It started on Monday morning when I was dressing up and I realized the scars on my face have gotten darker. Mind you, they're fixed drug eruptions caused by a drug allergy, so my left eyebrow and area under my mouth have these hyperpigmented circular lesions. I loathe how I look with them and try as I may, getting rid of them with an arsenal of expensive beauty products and herbal remedies is nigh impossible. I've been trying for 10 months and I fucking cannot.
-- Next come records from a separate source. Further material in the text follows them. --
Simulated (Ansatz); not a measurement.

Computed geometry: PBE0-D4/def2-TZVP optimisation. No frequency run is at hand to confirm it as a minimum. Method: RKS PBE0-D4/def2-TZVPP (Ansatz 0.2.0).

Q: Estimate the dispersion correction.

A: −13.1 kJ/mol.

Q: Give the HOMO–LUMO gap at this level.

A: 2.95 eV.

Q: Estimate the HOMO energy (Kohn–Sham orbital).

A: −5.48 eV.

Self-esteem nett loss = -5
On Wednesday, I went out with a friend from my Dino Media (ew) days and we were talking about another friend. She gets interesting projects and a lot of it is due to her amazing networking skills, then he added "It also helps that she looks like that" and that got me agreeing. Because looks do matter, and she's an impossibly beautiful person. At that point, I didn't feel envious of her but rather angry at my own circumstances. Because I was already on the lower end of the aesthetic spectrum and then suddenly I became allergic and suddenly I have these awful scars and from the lower end of the spectrum, I got bumped even lower.
It just didn't seem fair.
Self-esteem nett loss = -15
Then, there's also the pretty girl in Aaron's office and yes, yes I know that I shouldn't care but that got me thinking, I'm not remotely Aaron's type.
I mean sure, we like the same type of music and movies but notwithstanding all that, I'm simply not his type: Tall, cute, fair Chinese girls.
In fact, I'd go so far as to say I'm the complete opposite of that: Short Indian with the cuteness level of Harambe (RIP)
Self-esteem nett loss = Enough to warrant a post in my decrepit blog
To be quite frank, I don't know why we're still together, sometimes. At a certain point, it just feels like we're being forced by the length of time we have actually been together. It's not that I do not feel love for him, I just genuinely think he deserves better. I do feel my insecurities play a huge part in this, but what if my relationship is what's playing a bigger role in my insecurities? If I were single, I know for a fact I would still feel insecure, but what if I feel a little less?
Self-hate can be a very terrible thing. But to be beautiful and hate yourself, maybe that's not so bad, eh?
I wish no one has to feel this way but I know that I'm not the first person to feel like this nor will I be the last.